Dynamic Allocation and Latency: A Simple Benchmark
April 23, 2026 · Luciano Muratore
Dynamic Allocation and Latency: A Simple Benchmark
On the path to understanding low-latency C++, one lesson shows up early and repeatedly: dynamic memory allocation is expensive. Not in an abstract sense—measurably, concretely, nanosecond-by-nanosecond expensive. A simple benchmark is enough to make this visible.
The Two Programs
The experiment compares two versions of the same loop, each running one million iterations.
Version 1 — with dynamic allocation (main_new):
#include <iostream>
#include <chrono>
int main() {
const int N = 1'000'000; // number of operations
volatile long long sum = 0; // prevent optimization
auto start = std::chrono::high_resolution_clock::now();
for (int i = 0; i < N; ++i) {
int* p = new int(i); // dynamically allocate memory
sum += *p; // the operation we're timing
delete p; // free allocated memory
}
auto end = std::chrono::high_resolution_clock::now();
auto duration = std::chrono::duration_cast<std::chrono::nanoseconds>(end - start);
std::cout << "Total time: " << duration.count() << " ns\n";
std::cout << "Average latency per operation: "
<< static_cast<double>(duration.count()) / N << " ns\n";
return 0;
}
Version 2 — without dynamic allocation (main):
#include <iostream>
#include <chrono>
int main() {
const int N = 1'000'000; // number of operations
volatile long long sum = 0; // prevent optimization
auto start = std::chrono::high_resolution_clock::now();
for (int i = 0; i < N; ++i) {
sum += i; // the operation we're timing
}
auto end = std::chrono::high_resolution_clock::now();
auto duration = std::chrono::duration_cast<std::chrono::nanoseconds>(end - start);
std::cout << "Total time: " << duration.count() << " ns\n";
std::cout << "Average latency per operation: "

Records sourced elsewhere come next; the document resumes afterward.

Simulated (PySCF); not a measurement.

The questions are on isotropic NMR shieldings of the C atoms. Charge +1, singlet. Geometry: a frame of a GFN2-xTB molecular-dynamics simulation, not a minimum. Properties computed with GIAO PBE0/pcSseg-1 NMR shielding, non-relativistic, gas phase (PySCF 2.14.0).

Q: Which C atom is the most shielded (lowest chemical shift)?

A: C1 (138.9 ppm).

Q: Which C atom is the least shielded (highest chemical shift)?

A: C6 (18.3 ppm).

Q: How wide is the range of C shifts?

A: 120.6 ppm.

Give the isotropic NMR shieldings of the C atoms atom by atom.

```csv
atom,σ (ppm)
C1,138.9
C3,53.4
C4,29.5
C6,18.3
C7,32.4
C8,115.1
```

<< static_cast<double>(duration.count()) / N << " ns\n";
return 0;
}
The only difference is three lines: new, the dereference, and delete. Everything else is identical.
The Results
main_new — Total time: 141644700 ns
Average latency per operation: 141.645 ns
main — Total time: 1835900 ns
Average latency per operation: 1.8359 ns
The version with dynamic allocation is roughly 77 times slower per operation. One million iterations of new/delete take 141 ms. One million iterations of a plain stack addition take under 2 ms.
Why Allocation Is Slow
new and delete are not free. Behind a single call to new, several things can happen:
- The heap allocator must find a suitable free block of memory. This may require traversing a free list, splitting a block, or requesting more memory from the OS.
- The allocator often holds an internal mutex to remain thread-safe. Acquiring that mutex is a synchronization cost.
- The newly allocated memory may not be in the CPU cache, causing a cache miss on the first access.
deletemust return the block and potentially coalesce adjacent free memory—more bookkeeping.
Each of these is individually small. Together, across a million calls, they add up to 141 ms.
A stack variable, by contrast, is just an offset from the stack pointer. No search, no mutex, no cache miss for a fresh allocation. The CPU handles it in a single instruction.
Why This Matters for Low-Latency Code
In real-time audio, game engines, trading systems, or any latency-sensitive context, the cost of allocation is not just about throughput—it is about worst-case timing. The heap allocator does not guarantee how long it will take. On a busy system, an allocation could stall for an unpredictable amount of time.
This is exactly why, as discussed in the context of JUCE’s Audio Thread, real-time callbacks must never allocate. The solution is always the same: preallocate everything before the real-time loop begins, and do nothing but use that memory during the time-critical section.
Summary
- Dynamic allocation (
new/delete) introduces latency through heap traversal, internal mutex contention, and cache misses. - A benchmark of one million iterations shows a ~77x latency difference: 141.6 ns per operation with allocation vs 1.8 ns without.
- Stack variables are orders of magnitude faster because the CPU manages them directly, with no bookkeeping.
- In low-latency contexts, the heap allocator’s unpredictability is as dangerous as its average cost.
- Final Insight: Dynamic allocation is not just slow—it is unpredictably slow. In real-time code, that unpredictability is the real enemy. The numbers make it impossible to ignore.